Can Banking Learn from Music and Publishing?

March 7, 2016
Reading Time: 2 mins read

By Brian Nixon

If you’re considering the forces shaping the future of your bank and the banking industry—and you should be—keep an eye on the “digital disrupters.” Such initiatives and enterprises swept through the music and publishing industries—think of Pandora and Spotify in streaming music, or the Amazon Kindle in e-publishing—leaving in their wake revamped and revised business models, low-cost digitally-driven products and services, and faster and easier delivery systems.

In financial services, digital disrupters include PayPal, Moven, Quicken, Lending Club, Prosper, Google, Apple and others, says Joseph Cady, who spoke on the topic at ABA’s 2015 Directors’ Forum in Los Angeles.

“The trend is banking is becoming digitized,” says Cady, managing partner of CS Consulting Group. “This happened with music and books and it’s happening to the banking industry.”

Digital disrupters are very good at developing faster and easier—and frequently cheaper—solutions. These are features that appeal to unbanked or underbanked millennials. The disrupters can operate more nimbly because they are less regulated, Cady says. Disrupters also excel at picking off profitable niches. Quicken Loans, for example, has become one of the largest originators of mortgage loans and receives top marks from J.D. Power for customer service.

“Banking is simple, but the environment is complicated,” Cady says. “The regulators put [banks] through a tremendous amount of effort to provide deposit insurance.”

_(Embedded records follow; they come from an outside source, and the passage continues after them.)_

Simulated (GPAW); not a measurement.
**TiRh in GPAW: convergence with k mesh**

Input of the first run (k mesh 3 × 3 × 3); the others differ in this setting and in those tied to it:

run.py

Millennials—now roughly on par with baby boomers in terms of numbers participating in the American workforce—are a growth opportunity in banking and financial services. By contrast, older boomers, for example, have less need for credit than younger millennials. Millennials, who are projected to represent a large majority of the workforce by 2025, are also open to different alternatives when it comes to managing their money and they tend to see less of a need for traditional banks, Cady remarks. He points to the well-known Viacom survey as an example, which found that a larger majority of millennials would rather go to the dentist than visit a bank.

So, what can banks and their directors do? Cady says banks should focus on customer needs and priorities, and leverage technology to enhance efficiency and lower delivery costs of products and services. Better decision-making algorithms, for example, lower costs, smooth customer service and speed response times. Using “big data” enables better tailoring of products and services to specific customer needs, or better ways to suggest them to potential customers.

Still, key questions remain when it comes to efficiency. Among them: “What do we do about branches?” And: “Do you need to transform your bank? Do you want to be in this business in five and 10 years?”

For most institutions, the answer to the latter question is clearly yes. But it won’t necessarily be an easy road. Cady advises bank directors to think like competitors and not like bankers. What are your bank’s distinctive competencies? What compelling reasons do you offer customers to do business with your institution? Does your bank offer the right lines of business at the right time and through the right channels?

“The future is promising,” Cady says, “but [directors] will have to work hard.”